The warm humid day started for us, the father and son team, Joel Penn and Jeremy, before 6:00 am when we left our house and headed north for our father and son day of hiking. Two hours later, our Pontiac Grand Am, pulled into the Delaware Water Gap Dunnfield Creek parking lot. Eight year old Jeremy laced up his Merrill hiking boots while I laced up my Vasque hikers. Most of our gear that day came from REI, my favorite store since I discovered it in 2002. We spread open the National Geographic map of the area and pondered our choices. We decided to hike the Appalachian Trail (White Blaze) to Sunfish Pond. The return hike would be on the Dunnfield Creek Trail. It was warm and humid, so we decided to leave our North Face hats and jackets in the car. Jeremy put on his Phillies baseball cap, while I used my wide brimmed Sunbrella hat. We stuffed the Igloo with lunch in my backpack, adjusted my CamelBak hose, and off we went up the trail, each carrying a walking stick in our hands. (OK, first we both used the Porta Potty in the parking lot.)

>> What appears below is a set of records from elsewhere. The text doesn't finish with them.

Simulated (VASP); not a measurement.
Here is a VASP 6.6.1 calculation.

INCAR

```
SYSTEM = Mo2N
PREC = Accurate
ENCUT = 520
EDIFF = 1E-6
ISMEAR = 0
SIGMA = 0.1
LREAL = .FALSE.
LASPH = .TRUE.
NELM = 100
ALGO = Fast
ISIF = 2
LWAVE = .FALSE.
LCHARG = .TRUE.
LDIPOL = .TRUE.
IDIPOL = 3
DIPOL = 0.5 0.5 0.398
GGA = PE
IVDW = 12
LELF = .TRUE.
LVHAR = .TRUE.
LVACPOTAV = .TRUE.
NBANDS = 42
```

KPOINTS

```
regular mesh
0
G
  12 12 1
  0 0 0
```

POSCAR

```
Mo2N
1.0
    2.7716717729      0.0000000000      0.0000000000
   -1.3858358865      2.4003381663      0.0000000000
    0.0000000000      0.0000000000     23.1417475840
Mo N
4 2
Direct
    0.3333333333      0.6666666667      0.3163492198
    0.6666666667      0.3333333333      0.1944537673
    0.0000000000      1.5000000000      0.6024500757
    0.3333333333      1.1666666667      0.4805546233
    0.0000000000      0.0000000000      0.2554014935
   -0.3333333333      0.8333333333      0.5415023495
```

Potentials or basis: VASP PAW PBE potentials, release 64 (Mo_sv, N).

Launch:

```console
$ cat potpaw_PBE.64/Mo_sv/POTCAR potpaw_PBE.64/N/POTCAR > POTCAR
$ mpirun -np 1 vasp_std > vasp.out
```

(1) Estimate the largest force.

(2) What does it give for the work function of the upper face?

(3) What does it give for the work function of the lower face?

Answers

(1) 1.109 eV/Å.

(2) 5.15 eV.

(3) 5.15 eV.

We enjoyed our walk across the foot bridge and the trail quickly rose above the creek. Interstate 80 faded in the distance. About an hour into our hike, we came upon a narrow portion with ground cover on both sides of the trail. Up ahead no more than twenty feet, blocking our way, was a partially coiled reddish, brown Timber Rattlesnake (though we did not know what type of rattler it was at the time). Quickly and quietly we backed down the trail. The snake seemed content sunning itself on the trail and was in no rush to move along. We gently tossed a few small sticks in the snakes’ direction in hopes it would slither off the trail. The sticks landed far short of the snake. Annoyed by the disturbance, the snake slithered into the brush. We quickly moved up the trail beyond the spot where the snake had slithered by. A bit later, while taking a ten minute water break, two hikers approached, quite harried and upset. Apparently they had been walking through some brush (off trail) and a rattlesnake rattled and scared the sh.t out of them. They both swore they would never hike “off trail” ever again. This gave Jer and I a good chuckle.
We approached Sunfish Pond – our lunch destination. Jeremy discovered tadpoles, toads, water snakes and other wonderful friends in the Pond. We had a glorious lunch on the bench. The sun hid behind the clouds as we finished up our PB&J sandwhiches, apples and Oreo cookies.
We hiked our way down the muddy but passable trail to Dunnfield Creek. About an hour down the light drizzle turned to steady rain. Soon, we were soaked from our heads to our toes and all the way through to our socks. Our glorious time stomping through puddles and existing with the elements ended with the first loud thunder burst. We were fortunate to find a rock outcropping and made our way under it to escape the rainfall. We huddled together as the lightning and thunder exploded all around us. Finally the sky quieted, the rain slowed to a drizzle, and we made our way back down the trail. We reached the car mid-afternoon in a steady rain shower.
As we approached our car, it was immediately apparent that the driver side rear tire was flat. Oh our lucky day! We walked under Interstate 80 to the DWG Kittatinny Point Visitor Center. There I asked a Park Ranger to look after Jeremy while I changed the flat tire. Jeremy and the Ranger discussed the “Rattlesnake” and the thunder storm. Based on Jeremy’s description, it was determined we encountered a Timber Rattlesnake. The Ranger agreed to continue his chatting with Jeremy while I changed the flat tire.
Afterwards, I thanked the Ranger for his kindness in looking out for Jer. Before we left for home, we swapped our sogging wet clothes for some dry clothes and stopped at our favorite restaurant for grilled cheese sandwiches and Blue Bunny ice cream. It was a long exhausting and exhilarating father and son hiking day filled with all sorts of surprises and calamities. No wonder Jeremy napped the entire way home.